White Man, White Justice?
To an outsider, it seems almost unbelievable. A man with 3 prior DUIs kills two pedestrians while blacked-out and faces 51 months for two crimes that could each carry a maximum sentence of 20 years, had they happened 400 yards south, across the tribal boundary.
To American Indians, this is just the latest in a series of injustices visited unceasingly upon them by a system of laws that proports equality while bearing its teeth of systemic racism.

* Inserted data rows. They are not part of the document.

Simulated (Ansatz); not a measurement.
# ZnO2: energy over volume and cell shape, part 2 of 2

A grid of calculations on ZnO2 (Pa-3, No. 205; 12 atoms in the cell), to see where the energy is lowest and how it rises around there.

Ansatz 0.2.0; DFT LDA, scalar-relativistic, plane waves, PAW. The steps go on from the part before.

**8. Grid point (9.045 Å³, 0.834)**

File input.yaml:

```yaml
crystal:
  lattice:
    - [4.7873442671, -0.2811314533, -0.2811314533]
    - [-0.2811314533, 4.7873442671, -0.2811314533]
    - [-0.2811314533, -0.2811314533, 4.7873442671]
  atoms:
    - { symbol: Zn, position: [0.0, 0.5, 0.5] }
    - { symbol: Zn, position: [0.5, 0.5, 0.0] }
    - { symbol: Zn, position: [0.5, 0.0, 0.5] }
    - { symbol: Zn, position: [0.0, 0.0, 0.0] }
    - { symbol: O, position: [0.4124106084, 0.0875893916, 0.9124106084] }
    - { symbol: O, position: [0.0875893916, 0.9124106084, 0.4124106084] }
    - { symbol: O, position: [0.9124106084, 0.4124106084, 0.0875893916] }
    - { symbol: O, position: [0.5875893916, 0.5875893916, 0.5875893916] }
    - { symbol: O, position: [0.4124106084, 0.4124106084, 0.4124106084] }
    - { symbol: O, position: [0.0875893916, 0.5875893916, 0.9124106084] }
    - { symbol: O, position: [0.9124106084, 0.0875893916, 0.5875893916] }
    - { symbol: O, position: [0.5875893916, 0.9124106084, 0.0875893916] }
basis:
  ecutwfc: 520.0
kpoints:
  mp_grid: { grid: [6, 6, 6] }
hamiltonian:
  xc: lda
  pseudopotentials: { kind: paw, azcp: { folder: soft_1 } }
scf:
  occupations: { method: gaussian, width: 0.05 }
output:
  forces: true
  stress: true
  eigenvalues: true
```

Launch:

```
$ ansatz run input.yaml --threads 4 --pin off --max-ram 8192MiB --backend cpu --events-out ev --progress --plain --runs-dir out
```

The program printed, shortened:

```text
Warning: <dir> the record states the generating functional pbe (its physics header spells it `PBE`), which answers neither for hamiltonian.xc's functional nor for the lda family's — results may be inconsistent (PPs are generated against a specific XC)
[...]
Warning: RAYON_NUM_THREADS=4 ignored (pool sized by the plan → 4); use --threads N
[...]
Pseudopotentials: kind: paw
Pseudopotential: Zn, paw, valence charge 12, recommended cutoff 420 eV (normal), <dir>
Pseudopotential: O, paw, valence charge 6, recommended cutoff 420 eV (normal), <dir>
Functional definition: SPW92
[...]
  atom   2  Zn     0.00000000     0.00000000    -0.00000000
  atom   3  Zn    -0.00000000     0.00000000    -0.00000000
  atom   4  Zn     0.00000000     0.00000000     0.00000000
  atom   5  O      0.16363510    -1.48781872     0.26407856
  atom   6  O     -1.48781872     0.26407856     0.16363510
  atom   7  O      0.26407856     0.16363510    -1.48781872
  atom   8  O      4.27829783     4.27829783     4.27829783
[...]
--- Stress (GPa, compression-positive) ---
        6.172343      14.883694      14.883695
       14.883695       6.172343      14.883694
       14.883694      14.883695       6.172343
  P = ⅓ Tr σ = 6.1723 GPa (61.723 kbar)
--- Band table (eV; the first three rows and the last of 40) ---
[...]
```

On August 27th, 2008, Robert Whirlwind Horse, 23 of Manderson and Calonnie Randall, 26 of Wanblee were struck by Timothy Hotz’s vehicle with such force that their bodies were literally thrown straight out of their shoes. After the accident, Hotz, 61, continued driving south towards his home in Rushville, Nebraska. In the morning, not having remembered what had occurred the night before, but only that something dreadful had happened, he found Whirlwind Horse and Randall’s hair on his bumper and turned himself in to authorities. Only one year prior, Hotz was found guilty of his third DUI conviction. The conviction carried the possibility for Hotz of up to 2 years of prison, 18-36 months of alcohol treatment as well as a mandatory suspension of his driver’s license for at least one year. For some reason, Bennett County officials pled Hoyt’s third DUI down to a misdemeanor and saw no reason for more strict discipline than a one day course on substance abuse and a token 30 day suspension of his license. At the time of the accident, Hoyt had served 5 days in prison and had his license suspended for a total of 60 days.
In the past, Hoyt had run a store in Whiteclay for many years where he refused to sell liquor to Natives, but in 2001 he sold the business and afterward became more erratic in his actions. In 2004 he was convicted for Driving Under the Influence for the second time, after he swerved into oncoming traffic at 65 MPH and forced motorists in the oncoming direction onto the shoulder.
Again, it seems almost too difficult to believe. Had Hotz continued on his journey and killed two individuals due south of Whiteclay, Nebraska instead of due north, he would have faced the charge of ‘Vehicular Homicide’, subject to a minimum of 1 year and a maximum of 20 years in prison. However ‘Vehicular Manslaughter’ does not exist as a statute in Federal Court, where matters of Indian Nations are decided. There, the driving charge leveled against a person for the same crime is ‘Involuntary Manslaughter’ and is subject to a maximum sentence of 8 years in Federal prison.
So, when a plea for 51 months was entered by Timothy Hotz in Federal Court and accepted, Native people again felt the bitter sting of injustice. Though Hotz has said that he has given his life over to God, Native people have to wonder, how many dead 20 year olds must be struck for their lives to be given equal treatment under the law? How many warning signs are white people allowed to exhibit that natives, who are nearly 3 times as likely to be sent to South Dakota state prison, are not? We all wish compassion upon Mr. Hotz, however we must also be honest about what the current value of our legal convictions truly are when we allow a fellow human being who needs help to suffer, as Mr Hotz had suffered, publicly and privately, for so many years. And we must be demand inequities be addressed toward those who would seek to pronounce judgment on one group of people, without first assessing the moral need for equal justice toward themselves.